Don’t hesitate to go to the various restaurants around the island. Although many of them advertise a specific ethnic cuisine, like everywhere around the world they have their own mix of traditional and local. You might discover that ‘fried rice’ can have more than one flavour.
Gastronomes will find a variety of flavours and aromas inherited from the different migrations through its history. Culinary traditions from France, India, China and Eastern Africa have been passed on through generations.
Depending on the region, rice or a variety of flat bread called chapattis or roti, called farata (paratha) by the local people, is eaten with curries. The extensive use of spices like saffron, cinnamon, cardamom, and cloves and herbs such as thyme, basil, and curry leaves are the common ingredients that provide some powerful, yet subtle, flavour. Dal, a variety of lentil soup, are many and varied according to the type of lentil used; vegetables, beans, and pickles accompany the dishes. Dholl puri, originally an Indian delicacy, has become the fish and chips for Mauritians.
Biryani from Mughal origins is a dish prepared by the Muslim community, where meat is mixed with spiced rice and potatoes.
You can buy many snacks on the streets of Mauritius including the famous gateaux piments (a variant of the Indian vadai; literally, chilli cakes), and vegetable or meat samosas (puffs), along with octopus curry in bread. The tomato and onion based dish called Rougaille (pronounced rooh-guy) is a variation of the French ragoût. The dish usually consists of meat or seafood (corned beef and salted snoek fish rougaille are very popular with the locals). Mauritians eat this dish often if not daily.

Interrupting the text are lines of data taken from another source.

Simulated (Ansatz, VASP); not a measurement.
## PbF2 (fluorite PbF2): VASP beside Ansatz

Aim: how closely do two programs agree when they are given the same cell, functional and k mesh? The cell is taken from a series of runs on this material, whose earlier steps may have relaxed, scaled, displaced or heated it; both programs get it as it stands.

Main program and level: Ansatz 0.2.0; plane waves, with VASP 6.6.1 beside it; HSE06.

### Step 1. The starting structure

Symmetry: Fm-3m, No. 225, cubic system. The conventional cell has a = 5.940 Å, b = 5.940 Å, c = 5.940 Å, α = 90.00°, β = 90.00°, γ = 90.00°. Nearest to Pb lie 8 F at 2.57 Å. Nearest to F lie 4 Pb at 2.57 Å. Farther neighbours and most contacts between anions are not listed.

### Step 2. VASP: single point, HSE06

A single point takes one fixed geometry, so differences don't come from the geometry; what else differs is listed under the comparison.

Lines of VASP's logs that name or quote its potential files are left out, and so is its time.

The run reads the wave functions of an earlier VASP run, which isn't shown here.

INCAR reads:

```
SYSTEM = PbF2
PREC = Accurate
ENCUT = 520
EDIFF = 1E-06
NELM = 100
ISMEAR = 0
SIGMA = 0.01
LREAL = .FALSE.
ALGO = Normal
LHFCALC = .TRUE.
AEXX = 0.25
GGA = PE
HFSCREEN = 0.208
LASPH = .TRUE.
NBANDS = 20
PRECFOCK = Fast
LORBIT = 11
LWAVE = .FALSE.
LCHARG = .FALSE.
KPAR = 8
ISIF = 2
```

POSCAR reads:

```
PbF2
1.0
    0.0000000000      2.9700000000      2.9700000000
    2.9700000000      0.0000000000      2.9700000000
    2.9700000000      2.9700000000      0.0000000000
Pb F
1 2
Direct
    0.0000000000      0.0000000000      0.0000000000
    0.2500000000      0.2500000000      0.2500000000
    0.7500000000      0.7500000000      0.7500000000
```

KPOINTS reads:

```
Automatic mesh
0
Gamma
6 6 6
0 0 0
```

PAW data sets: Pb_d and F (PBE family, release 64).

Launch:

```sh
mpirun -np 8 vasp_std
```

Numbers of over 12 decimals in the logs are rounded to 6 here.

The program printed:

Mauritians have a sweet tooth and make many types of ‘gateaux’, as they are called. The cakes vary and you can find cakes very much like those in France and others similar to Indian sweets like Gulab Jamun and Rasgulla among many others.
When leaving Mauritius, don’t wait until you go through passport control if you want to have a snack. The coffee shop after passport control is not value for money. You would be better off visiting the snack bar before check-in and taking your purchases through with you. However, remember that due to the liquids, aerosols and gels rules, you are limited to the amount of liquids you can take through the passport control.
Mauritius produces a wide range of cane rum. It is very cheap and is a nice drink when mixed with cola and ice. A popular drink is coconut water with a dash of lime and a splash of local rum over ice.
The local beer, Phoenix, costs around Rs30 for a pint. Usually served very cold. The local Black Eagle beer, brewed in Nouvelle France is also good.
The Medine Estate Refinery shop at Bambous (4 km from Flic en Flac), on the west of the Island, has a wide variety of locally produced rums and liquors.